Prototyping, 3D printing, additive manufacture, whatever we choose to call it now offers a wide variety of options and importantly capabilities. Which one is ‘best’ depends on what you are trying to achieve.
Define and prioritise your goals
So, step one, define and prioritise your goals. These should include delivery, cost, quantity, accuracy, surface finish, and material for starters. Now given this to work with, we can start to narrow down the options.
The first consideration ironically has got to be delivery. If the parts are required same day then this will usually set a geographic radius and narrow the options to someone who will have a machine idle waiting to jump on your job as soon as it arrives.
A perfect example happened to us yesterday, we received a request for 6-off small parts to be available for collection later that day or latest first thing the following morning. Material had to be robust, geometry was simple, accuracy good. This was achieved by CNC turning and the parts were in our hands just after midday.
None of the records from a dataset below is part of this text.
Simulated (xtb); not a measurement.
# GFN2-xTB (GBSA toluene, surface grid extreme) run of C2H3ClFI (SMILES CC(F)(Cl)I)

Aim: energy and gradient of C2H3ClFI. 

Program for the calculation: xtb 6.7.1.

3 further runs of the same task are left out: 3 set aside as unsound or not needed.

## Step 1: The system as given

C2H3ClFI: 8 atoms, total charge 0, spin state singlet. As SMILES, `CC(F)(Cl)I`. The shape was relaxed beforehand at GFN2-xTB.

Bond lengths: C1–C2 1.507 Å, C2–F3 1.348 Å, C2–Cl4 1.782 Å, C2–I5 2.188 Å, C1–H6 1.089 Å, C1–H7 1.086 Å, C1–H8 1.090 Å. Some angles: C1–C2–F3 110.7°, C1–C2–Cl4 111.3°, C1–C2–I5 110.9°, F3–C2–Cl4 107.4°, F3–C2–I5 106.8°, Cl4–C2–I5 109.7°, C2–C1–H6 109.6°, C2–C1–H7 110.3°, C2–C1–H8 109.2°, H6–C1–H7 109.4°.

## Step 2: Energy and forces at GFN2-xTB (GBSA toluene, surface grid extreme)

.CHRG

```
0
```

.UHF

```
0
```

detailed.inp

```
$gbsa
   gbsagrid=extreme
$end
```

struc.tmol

Getting things done quickly is not just about the process but about machine loading and willingness of the supplier to go that extra mile and make things happen….and of course a little bit of luck!
Increase the delivery slightly and there would have been other equally applicable options.
Costs and budget
Secondly, budget is of increasing importance, as there are now printers in existence that range from a few hundred pounds to hundreds of thousands of pounds. These deliver a huge range of materials and accuracies as well as quality. This is not to denigrate the lower end printers, just to highlight that suppliers will invest serious sums of money to achieve a quality level. If you don’t need this then there are options to reduce cost, the difficulty is frequently in understanding or specifying the acceptable concessions.
How many do you need?
Number three is quantity, which is going to affect process selection due to the associated economics and timescales. One hundred parts in three days can be resolved several ways and is very dependent on material, geometry and surface finish requirements. For example, laser sintering (SLS) will be faster than fused deposition modelling (FDM), but both options would be thwarted by specifying a gloss finish.
The final touches
Accuracy can also be affected by machine type but also part design, orientation, process selection and monitoring. The application is likely to impose requirements for parts to fit together, for example bearing location diameters, although the option of using a secondary process always exists. If the layer thickness is greater than the desired accuracy on a feature, then build orientation becomes important and must be specified.
Surface finish is a function of the process, material and calibration. For example, whilst laser sintering gives great material properties, the surface finish is not as good as Stereolithography. If parts are for airflow modelling or cosmetic this may be an issue that needs to be taken into consideration.
Material choice has huge ramifications and knowing the production intent is always useful. Specifying a metallic part over a polymer will immediately have cost and lead-time implications, as will any ‘finishing’ work that is required, be that anodising or painting. So, if the part is purely required for an assembly trial, can a polymer be substituted?
At Plunkett Associates we are working through this kind of analysis all the time, looking for what will meet your goals and what trade-offs are necessary. The importance of knowing how each of these factors impacts your requirement will help us to help you.